Definition of the Term, “Objective”
The Subcommittee on Target-setting, chaired by Dr. Patrick Remington, had circulated in advance of the call draft definitions for the terms “objective” and “target.” An initial, proposed definition for “objective” was:

  • “Results of specific activities to be achieved over a stated time. Objectives are specific, measurable, and realistic statements of intention.”

Based on the written comments of Committee members on this definition, it was revised as follows:

  • “Objectives are specific, measurable, and realistic statements of intended outcomes over a stated period of time (by 2020).”

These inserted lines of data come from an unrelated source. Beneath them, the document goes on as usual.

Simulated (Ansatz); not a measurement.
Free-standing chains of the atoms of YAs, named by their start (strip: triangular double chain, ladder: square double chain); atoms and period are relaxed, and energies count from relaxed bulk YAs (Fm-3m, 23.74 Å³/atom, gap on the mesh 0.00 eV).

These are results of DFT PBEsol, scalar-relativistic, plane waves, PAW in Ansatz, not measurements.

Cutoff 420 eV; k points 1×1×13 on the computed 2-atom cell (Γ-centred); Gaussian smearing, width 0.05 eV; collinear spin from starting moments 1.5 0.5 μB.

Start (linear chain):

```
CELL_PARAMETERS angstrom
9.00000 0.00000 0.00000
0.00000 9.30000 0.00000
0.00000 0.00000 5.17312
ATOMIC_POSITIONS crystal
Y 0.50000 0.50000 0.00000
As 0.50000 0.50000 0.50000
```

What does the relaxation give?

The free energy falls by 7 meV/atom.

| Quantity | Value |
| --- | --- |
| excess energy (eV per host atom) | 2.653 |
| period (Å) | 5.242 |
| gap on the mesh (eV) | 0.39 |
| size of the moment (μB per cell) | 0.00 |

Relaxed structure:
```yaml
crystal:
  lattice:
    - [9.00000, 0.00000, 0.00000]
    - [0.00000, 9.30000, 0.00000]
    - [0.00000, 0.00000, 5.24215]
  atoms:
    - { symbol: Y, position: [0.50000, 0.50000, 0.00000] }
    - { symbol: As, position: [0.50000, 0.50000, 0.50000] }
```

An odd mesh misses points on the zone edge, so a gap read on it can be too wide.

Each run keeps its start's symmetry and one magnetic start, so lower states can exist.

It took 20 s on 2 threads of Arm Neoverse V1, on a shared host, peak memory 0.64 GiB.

Dr. Remington said that he has found the acronym S.M.A.R.T. (Specific, Measurable, Attainable, Realistic and Time-limited) to be helpful in his work with communities, and he argued for using that if possible. Regarding the phrase, “activities to be achieved over time,” he felt that objectives should not be limited to activities, because there are also process and outcome objectives as well. The proposed definition seemed to him to be a definition of outcome objectives. Dr. Fielding said the definition should be something everyone can understand. Dr. Remington was fine with the draft, and felt strongly that “time” should be included in it.

Dr. Shiriki Kumanyika, Committee Vice-Chair, said that the Committee should look the definition of objectives in conjunction with the definition of targets. One could envision a broad objective that would have within it specific targets. Dr. Fielding agreed that targets and subobjectives could be for different periods of time. He said that the group should be clear about what these differences are for the sake of consistency. Dr. Kumanyika asked whether the FIW is using existing definitions of these terms, but RADM Slade-Sawyer said the FIW had not tackled this issue yet. Carter Blakey, ODPHP, noted that Healthy People has historically considered an “objective” to be a general statement, and a “target” to be an actual percentage. So an objective could be, “Increase the proportion of women who’ve received mammograms at the recommended rate,” and the target could be, “100% of women should receive mammograms at the recommended rate.”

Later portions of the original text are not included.